There is an unfortunate myth about estate planning: It is only appropriate for seniors or the elderly. While estate planning is unquestionably important for this age group, the truth is that all of us need to plan our estates and get our affairs in order regardless of how young or healthy we are. There are many reasons for this. Furthermore, some states, such as California, have their own tax laws that are vital to understand.
An unfortunate truth: You could die young
None of us like to think about the possibility of dying young, but the ugly and unfortunate truth is that it could happen to any of us. Consider the following facts.
- Life expectancy is shrinking in the United States, largely as a result of a rise in drug overdoses, suicides and other illnesses.

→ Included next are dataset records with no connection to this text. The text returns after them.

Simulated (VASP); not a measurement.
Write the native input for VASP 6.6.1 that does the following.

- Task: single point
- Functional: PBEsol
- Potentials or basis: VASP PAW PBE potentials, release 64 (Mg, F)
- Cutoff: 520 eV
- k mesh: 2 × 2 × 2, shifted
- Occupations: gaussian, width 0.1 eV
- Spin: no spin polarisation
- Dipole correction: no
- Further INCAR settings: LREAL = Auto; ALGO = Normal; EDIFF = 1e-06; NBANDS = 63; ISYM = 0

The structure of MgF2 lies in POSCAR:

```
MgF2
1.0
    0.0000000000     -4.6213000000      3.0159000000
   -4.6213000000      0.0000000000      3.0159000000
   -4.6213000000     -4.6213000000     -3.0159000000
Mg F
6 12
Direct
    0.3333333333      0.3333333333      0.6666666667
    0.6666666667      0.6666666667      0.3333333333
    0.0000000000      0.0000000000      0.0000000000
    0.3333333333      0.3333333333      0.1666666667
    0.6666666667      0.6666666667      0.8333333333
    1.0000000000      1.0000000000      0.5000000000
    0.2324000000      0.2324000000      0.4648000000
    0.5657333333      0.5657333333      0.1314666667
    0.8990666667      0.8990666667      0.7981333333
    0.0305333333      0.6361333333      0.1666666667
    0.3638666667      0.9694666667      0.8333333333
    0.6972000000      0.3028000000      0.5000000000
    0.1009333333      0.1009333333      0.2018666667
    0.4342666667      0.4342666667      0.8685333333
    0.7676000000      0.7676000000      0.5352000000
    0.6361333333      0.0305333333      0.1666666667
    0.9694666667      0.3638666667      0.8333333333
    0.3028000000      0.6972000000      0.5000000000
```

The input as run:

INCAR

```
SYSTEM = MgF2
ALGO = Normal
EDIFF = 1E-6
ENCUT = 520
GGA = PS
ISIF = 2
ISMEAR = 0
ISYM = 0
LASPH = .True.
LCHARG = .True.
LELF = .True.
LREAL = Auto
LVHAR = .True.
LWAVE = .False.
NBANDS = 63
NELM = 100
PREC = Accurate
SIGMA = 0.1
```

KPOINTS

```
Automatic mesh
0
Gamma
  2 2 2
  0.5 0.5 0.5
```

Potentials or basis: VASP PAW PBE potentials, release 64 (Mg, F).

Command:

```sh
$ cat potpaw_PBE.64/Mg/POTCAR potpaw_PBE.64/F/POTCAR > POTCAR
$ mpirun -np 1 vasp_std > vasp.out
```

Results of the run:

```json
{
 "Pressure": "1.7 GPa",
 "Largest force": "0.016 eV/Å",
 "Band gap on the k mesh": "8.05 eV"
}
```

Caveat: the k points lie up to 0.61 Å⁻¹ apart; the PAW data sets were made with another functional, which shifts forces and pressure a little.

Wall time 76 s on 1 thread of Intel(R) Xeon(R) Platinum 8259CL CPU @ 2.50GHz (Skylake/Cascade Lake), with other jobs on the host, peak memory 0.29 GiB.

- Tens of thousands of Americans die every year with the deaths occurring as a result of accidents, violence or an unexpected illness.
Significant tax advantages
A little-discussed advantage of taking the appropriate estate planning measures is that there are major tax advantages to doing so. Even if you are young, or relatively young, you can begin the process of setting up trusts to minimize your tax burden. Some states, such as California, do not have estate taxes, but there are still major federal taxes you could incur. These taxes will grow if you do not structure your estate appropriately, meaning that the federal government may siphon off a significant chunk of your wealth before it goes to your family. Indeed, when done properly, estate planning can help reduce your tax burden even while you are still alive.